Hi

Two teachers talk to each other. One says the other one that she found a piece of paper with some information on it. It said that one of the pupils from the school was abused by her grandma (Phoebe Rigby). The other teacher (Miss Benson) who sees this piece of paper says:

That’s an easy one. Somebody’s trying to pull your leg, Miss Mayfield. If ever’ there was a daft doting old grandmother, Phoebe Rigby is it. This,’ she waved the paper ‘is as though I said you gave yourself three helpings of food every day and made Bobby Fakes go short. See?’

Bobby Fakes was the newcomer, who had very quickly

decided that school was nothing to cry about.

‘But why should anybody play such a joke on me, Miss

Benson?’

‘Well, you’ll remember St Augustine – “Not Angles but angels.” It works the other way, too – “Not angels but

Angles.” You mustn’t be misled by all this flaxen hair and blue eyes.’

So the second teacher doesn't believe that this information is true.

Does "cry about" here mean "nothing special"?

Is "you'll remember" a kind of question like "Do you remember the quote from St Augustine which said ...
Hi,

Two teachers talk to each other. One says the other one that she found a piece of paper with some information on it. It said that one of the pupils from the school was abused by her grandma (Phoebe Rigby). The other teacher (Miss Benson) who sees this piece of paper says:

That’s an easy one. Somebody’s trying to pull your leg, Miss Mayfield. If ever’ there was a daft doting old grandmother, Phoebe Rigby is it. This,’ she waved the paper ‘is as though I said you gave yourself three helpings of food every day and made Bobby Fakes go short. See?’
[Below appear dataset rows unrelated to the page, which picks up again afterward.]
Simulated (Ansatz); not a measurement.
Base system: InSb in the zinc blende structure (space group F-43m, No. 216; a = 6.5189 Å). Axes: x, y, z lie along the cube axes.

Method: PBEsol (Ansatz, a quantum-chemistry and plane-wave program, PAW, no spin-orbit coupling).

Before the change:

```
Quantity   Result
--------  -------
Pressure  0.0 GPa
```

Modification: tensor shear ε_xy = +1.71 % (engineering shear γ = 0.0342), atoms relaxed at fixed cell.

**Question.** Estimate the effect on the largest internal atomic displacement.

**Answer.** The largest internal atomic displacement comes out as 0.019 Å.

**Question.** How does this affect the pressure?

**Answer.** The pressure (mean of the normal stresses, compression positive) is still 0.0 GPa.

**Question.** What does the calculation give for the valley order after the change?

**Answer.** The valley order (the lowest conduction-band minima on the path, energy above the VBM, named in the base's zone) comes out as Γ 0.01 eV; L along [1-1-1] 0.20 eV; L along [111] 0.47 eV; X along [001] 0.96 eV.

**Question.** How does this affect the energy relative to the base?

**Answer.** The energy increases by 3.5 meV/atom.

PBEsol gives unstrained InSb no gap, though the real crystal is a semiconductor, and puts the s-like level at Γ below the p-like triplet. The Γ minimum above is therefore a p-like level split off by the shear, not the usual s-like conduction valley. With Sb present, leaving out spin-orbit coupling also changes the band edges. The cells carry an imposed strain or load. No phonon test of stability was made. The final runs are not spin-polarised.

Bobby Fakes was the newcomer, who had very quickly

decided that school was nothing to cry about.

‘But why should anybody play such a joke on me, Miss

Benson?’

‘Well, you’ll remember St Augustine – “Not Angles but angels.” It works the other way, too – “Not angels but

Angles.” You mustn’t be misled by all this flaxen hair and blue eyes.’

So the second teacher doesn't believe that this information is true.

Does "cry about" here mean "nothing special"? No. Nothing to be sad about. ie school was good, not bad.

Is "you'll remember" a kind of question like "Do you remember the quote from St Augustine which said ...

Yes. It's a polite way to remind someone of something that they may possibly have forgotten about.

Clive
Hi

So there was no reason for him to complain about that school? It seemed to be OK for him?

I have one more question. There's a sentence which starts right behind the sentence "you mustn't be misled by all this flaxen hair and blue eyes" and it says: "As she said this, Sally Benson made a movement of her head, which set her own golden curls astir, and narrowed her blue eyes with a kind of knowing mirth, ranging herself,most endearingly, alongside the Angles who were not angels.

To me it means that she moved her head, moving at the same time her golden curls and narrowing her eyes and by doing all this (or maybe just narrowing her eyes) she ranged herself, very charmingly, with the Angles who were not angels.

I understand that "range herself alongside" and "range herself with" mean the same? So by narrowing her eyes she, in a very charming way (most endearingly) made herself look/resemble the Angles rather than angels. It seems to me that is has some negative connotation.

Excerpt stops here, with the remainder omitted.